-
What is git?
Git is a version control system (vcs). This means that git keeps track of how files are changed over time and allows you to easily restore any previous version of a file. You can also have multiple versions at a time, sync file across computers, and even edit them collaboratively with other people. Basically, git is a word processor's undo functionality on steroids.
-
Why should I use it?
You may already have an existing workflow using Word's revision system or Google docs for collaborative writing. Why, then, should you switch?
-
Die normative Kraft des Faktischen ('the normative force of facts')
Git is used in a lot of our graduate level courses. If you have to deal with it anyways, you might just as well do it well. -
Universality
Word's revision system only works with Word files, and you have to have access to MS Word, which pretty much limits you to Windows and OS X. Google docs is available on every OS that has a modern browser, but again you are limited to a specific tool. In both cases you also have vendor lock-in: if Microsoft or Google stop supporting the product, you can kiss your version control system good-bye.Git has a very different approach: it is open-source and thus available for free on a large number of platforms. It has an enormous community, which ensures that it will be supported for decades to come. Git is not tied to a particular service infrastructure --- you can just use it locally without an internet connection, add an online service like GitHub or gitlab for distribution and backup purposes, or set up your own git server in a few minutes. Although it is designed with plain text files in mind, it works with all files (even binaries). Git works at the level of file systems rather than individual files so that you can keep track of the revision history of entire folders rather than just invidiual files. This is essential for any kind of project that involves more than one file, which includes writing research papers in LaTeX and all decently sized coding projects. Finally, git has excellent support for automatically merging multiple versions of a file into one that incorporates all changes, which is essential for collaborative writing.
-
-
Why should I not use it?
Git is very powerful, and with great power comes great responsibility. If you do not like tools that cannot be picked up intuitively in five minutes, and you are horrified by the thought that even after five years of extensive usage there will be certain git features you weren't aware of, look somewhere else.
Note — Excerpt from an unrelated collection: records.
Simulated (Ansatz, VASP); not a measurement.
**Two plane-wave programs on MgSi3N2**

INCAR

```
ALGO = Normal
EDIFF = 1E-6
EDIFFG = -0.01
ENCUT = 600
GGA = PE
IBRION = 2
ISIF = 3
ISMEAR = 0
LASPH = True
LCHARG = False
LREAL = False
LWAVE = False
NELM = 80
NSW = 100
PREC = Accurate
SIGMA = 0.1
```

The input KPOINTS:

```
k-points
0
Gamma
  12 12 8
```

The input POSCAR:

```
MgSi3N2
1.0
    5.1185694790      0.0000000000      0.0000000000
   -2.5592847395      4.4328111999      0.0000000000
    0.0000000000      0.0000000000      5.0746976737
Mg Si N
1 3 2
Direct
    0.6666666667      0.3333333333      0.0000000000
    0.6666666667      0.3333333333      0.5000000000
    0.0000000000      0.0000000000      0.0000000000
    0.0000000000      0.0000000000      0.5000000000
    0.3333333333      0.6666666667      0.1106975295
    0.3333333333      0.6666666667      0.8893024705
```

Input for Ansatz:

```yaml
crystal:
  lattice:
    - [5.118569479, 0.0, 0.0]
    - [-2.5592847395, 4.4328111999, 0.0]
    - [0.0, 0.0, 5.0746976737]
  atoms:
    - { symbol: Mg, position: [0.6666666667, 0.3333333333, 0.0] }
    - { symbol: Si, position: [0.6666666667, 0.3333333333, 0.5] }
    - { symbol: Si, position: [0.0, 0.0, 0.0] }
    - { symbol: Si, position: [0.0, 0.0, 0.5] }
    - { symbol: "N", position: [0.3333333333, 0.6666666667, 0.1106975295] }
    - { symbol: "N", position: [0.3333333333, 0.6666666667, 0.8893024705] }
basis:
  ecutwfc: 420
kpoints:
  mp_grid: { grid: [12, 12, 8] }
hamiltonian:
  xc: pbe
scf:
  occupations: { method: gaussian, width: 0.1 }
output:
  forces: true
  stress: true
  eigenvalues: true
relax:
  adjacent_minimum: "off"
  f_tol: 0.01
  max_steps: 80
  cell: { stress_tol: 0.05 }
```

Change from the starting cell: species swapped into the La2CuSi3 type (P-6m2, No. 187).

For this tutorial, we assume that you have the following tools installed: git and gitk (or alternatively tig). Under Linux, you can use your package manager. For Debian and its derivatives like Ubuntu and Mint the command is
sudo aptitude install git gitk tig
or
sudo apt-get install git gitk tig
For other OSs, you can either google setup instructions or use the virtual machine of the Computational Linguistics Lab, which already comes with all required tools pre-configured:
- Download and install VirtualBox.
- Download the virtual machine image and import it into VirtualBox.
There are many GUI tools for git, but we will mostly use the command line. This has several advantages:
-
Few GUI tools are available on all three major platforms (Windows, OS X, Linux). The command line version of git is available virtually everywhere (including BSD, Android, and iOS).
-
Every GUI tool does things slightly differently. The command line is the same everywhere.
-
Related to the previous point, the command line has a stable user interface. Sometimes features get added, but existing commands stay the same. GUIs, on the other hand, change with each iteration, moving things around and greatly altering the workflow in a futile attempt to maximize user-friendliness.
-
GUI tools try to streamline working with git but actually end up muddling the core concepts behind git.
-
If you know how to use the command line, you won't struggle with any GUI tool. The opposite does not hold.
-
The command line tool is directly accessible from good text editors like vim and emacs. GUI tools are monolithic blocks that do not integrate with anything else.
-
If you are in a text-only environment, for instance a remote server you are connected to via ssh, the command line is all you have.
Git's workflow revolves around repositories. A repository is just a folder that also contains some hidden files and folders created by git. So any arbitrary folder can be turned into a git repository.
Suppose you want to turn the folder foo
in your home repository into a git repository.
This is very easy to do:
- Open a terminal.
- Enter
cd ~/foo
to change the current directory tofoo
. - Run
git init
.
You now have a fully functional git repository.
One of git's main advantages is that it allows you to reuse repositories created by other people. This is called cloning. When you clone a repository, you create an identical copy of that repository on your computer, and you can work with that repository as if you had created it yourself.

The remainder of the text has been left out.